Blogging as boring
The Internet is still what you want it to be. I want mine to be boring.
A couple of weeks ago, I heard an interesting observation from one of my favorite technologists, Scott Hanselman:
The rule on my team is that if you did a thing, there’s a URL to back up that you did that thing. If I give you a list of ten things, you should come back with 10 URLs. The URL could be a GitHub pull request, it could be a Word doc, it could be a Markdown file, it could even be a comment on a code review. … If it doesn’t have a URL, it probably didn’t happen. [source]
Even though this is a new way I will be thinking about things, it is not particularly profound. It is just eminently practical. A URL is how something persists and gets found. But not all URLs are equal: some are public and persistent. Others are gated behind logins, contingent on a platform’s continued existence or subject to decisions I do not control.
For things I want to persist, I choose the former–public and persistent. That is the whole thing. There is no drama here. There are no politics here. There is no bad guy.
This month marks one year since I deleted my Facebook and Instagram accounts. Not deactivated…actually deleted. Gone. If you’re looking for a dramatic exit story, I’m sorry to say you’ll be disappointed. This was not a statement about privacy, politics, or algorithmic manipulation. The truth was simpler: Facebook had become less interested in connecting me with the people with whom I was there to connect. But that is Facebook’s prerogative to do so as it’s their platform. Leaving was mine.

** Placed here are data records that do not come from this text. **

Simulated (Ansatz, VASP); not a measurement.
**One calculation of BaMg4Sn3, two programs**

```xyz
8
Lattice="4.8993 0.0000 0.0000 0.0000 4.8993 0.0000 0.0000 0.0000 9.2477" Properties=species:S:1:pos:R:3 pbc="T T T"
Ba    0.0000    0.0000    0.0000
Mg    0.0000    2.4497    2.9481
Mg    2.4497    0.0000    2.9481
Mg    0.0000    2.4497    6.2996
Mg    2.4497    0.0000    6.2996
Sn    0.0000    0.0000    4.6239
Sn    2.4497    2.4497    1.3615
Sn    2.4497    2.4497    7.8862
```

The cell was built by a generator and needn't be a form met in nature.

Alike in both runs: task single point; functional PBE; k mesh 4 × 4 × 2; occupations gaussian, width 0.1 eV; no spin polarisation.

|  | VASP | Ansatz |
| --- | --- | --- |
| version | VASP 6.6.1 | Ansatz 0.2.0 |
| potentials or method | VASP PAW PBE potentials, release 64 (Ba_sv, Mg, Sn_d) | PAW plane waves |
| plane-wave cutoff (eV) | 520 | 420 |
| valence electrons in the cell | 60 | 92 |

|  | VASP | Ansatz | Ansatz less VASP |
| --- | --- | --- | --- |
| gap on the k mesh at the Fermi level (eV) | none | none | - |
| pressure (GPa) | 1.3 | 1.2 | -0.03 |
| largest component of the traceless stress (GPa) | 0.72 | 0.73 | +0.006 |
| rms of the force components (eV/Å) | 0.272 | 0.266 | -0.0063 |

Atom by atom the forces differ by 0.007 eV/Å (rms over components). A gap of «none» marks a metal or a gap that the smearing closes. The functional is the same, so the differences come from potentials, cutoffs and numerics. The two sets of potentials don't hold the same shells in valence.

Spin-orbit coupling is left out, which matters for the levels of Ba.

But this essay is not about Meta or Facebook. It’s not about social media. It is about where things live. That is a less interesting topic, which is the point.
I have had some sort of blog for nearly two decades now. The early years were lost to a WordPress update gone awry in 2014, which is its own lesson about persistence and backups. The middle years are being curated. But in the past couple of years, I have returned to blogging with a clearer purpose: I want what I write to stick around.
The historical record is not an argument. It is the record. Geocities is gone. MySpace is a husk. Vine is a memory. Google+ was a punchline before it was a shutdown notice. Twitter became something else entirely. These are not predictions about current platforms nor are they accusations: they are observations about what has happened, repeatedly, for as long as platforms have existed.
Platforms are transient. The question is not if they will last, but whether what you put on them is also transient.
In 2018, I shared a few observations about platform fragility. A platform I had used suspended my (then mothballed) account on that platform, apparently caught up in an automated sweep by accident.
When you create content, unless you’re hosting it on a platform that’s wholly under your control, there’s no guarantee that it will be out there in the future. That should give everyone pause.
That turned out to be far more prescient than I intended. But even that framing is too dramatic. The real lesson is much more mundane and boring: things disappear. Keep backups.
What does infrastructure you control actually look like?
For me, it’s simple. This blog is content and infrastructure I control, which is portable and backed up. If any piece of the chain failed tomorrow, I can stand up a replacement within 12 hours. If I change platforms, the content migrates. The words are not trapped in a proprietary database or gated behind a login. They are text files with URLs.
I spent six weeks building a custom content management system (CMS) for this site, which I documented. This sounds like overkill (and perhaps it is…if it’s worth doing, it’s worth overdoing) until you remember the goal was not impressive architecture. It is boring persistence.
That is the frame I keep coming back to: boring.
Backups are boring. That is the entire point of backups. You do not want excitement in your backup strategy. You want your backups to sit there, unnoticed, until the day you need them–and then you want them to work.
A blog, in this framing, is a backup of your public thinking. Social media is exciting, dynamic, optimized for engagement. It’s also ephemeral, platform-dependent, and not yours. A blog is boring. It is persistent, portable, yours.
This is not ideology. This is not a political statement. This is not me raging against the Algorithm™. This is infrastructure planning. The same logic I apply to any important data personally or at work is what I apply here: keep copies, control the format, and do not depend on a single provider’s continued goodwill.
I apply the same thinking to my team at work. I apply this to my files. Why would I not apply it to the things I write?
There is no argument here, really. There is no statement, no polemics, no “bad guys”. This is just IT maintenance.
One year in, this boring thing is still here. The exciting things continue to churn.
A year ago, I closed an essay with this line: “The Internet is what you want it to be. Make it good.”
I still believe that. But I would add a coda now:
“The internet is what you want it to be. I want mine to be boring.”